She is baseball's Mecca, the requisite pilgrimage for every able-bodied fan in the course of his or her lifetime. She is its pillar, a testament to the game's tradition, yet a rock on which its future is founded. Her name is Camden Yards.
Last Friday evening, my son and I made our pilgrimage. What had started as a celebration of the bricks-and-mortar portal between baseball's storied history and its modern comforts proved to be much more. Ours was a rite shared between a million fathers and a million sons before us, one catalyzed by the coincidental occasion of a baseball game.
I cannot account for the 14 years it took for this journey considering my travels have taken me through Baltimore several times in recent years. Maybe there wasn't a good enough reason until now. My middle son has come of age and has chosen baseball. He is the only one of my children to do so. It is largely for him that I try to take in a game whenever we visit a major league city.

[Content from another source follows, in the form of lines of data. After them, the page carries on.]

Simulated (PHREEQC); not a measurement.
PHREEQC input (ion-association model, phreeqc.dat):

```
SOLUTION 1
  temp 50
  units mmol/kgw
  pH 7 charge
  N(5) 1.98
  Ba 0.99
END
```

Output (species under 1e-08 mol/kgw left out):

As the rest of the family is decidedly non-baseball, there was only the motel room and a nearby Burger King for them on this Friday night. My son and I had dibs on the minivan and headed downtown, uncertain of what to expect. You see, Bostonians ascribe a mythical quality to their baseball stars and we have more than once found ourselves washed away in the flood of fans pouring into the aged confines of Fenway Park each night. It has gotten to the point where an occasional scrap from the bosses' season ticket buffet has surrendered its virtue to inbound traffic, scarce parking, and obstructed views. Going to the ballpark has become a dread.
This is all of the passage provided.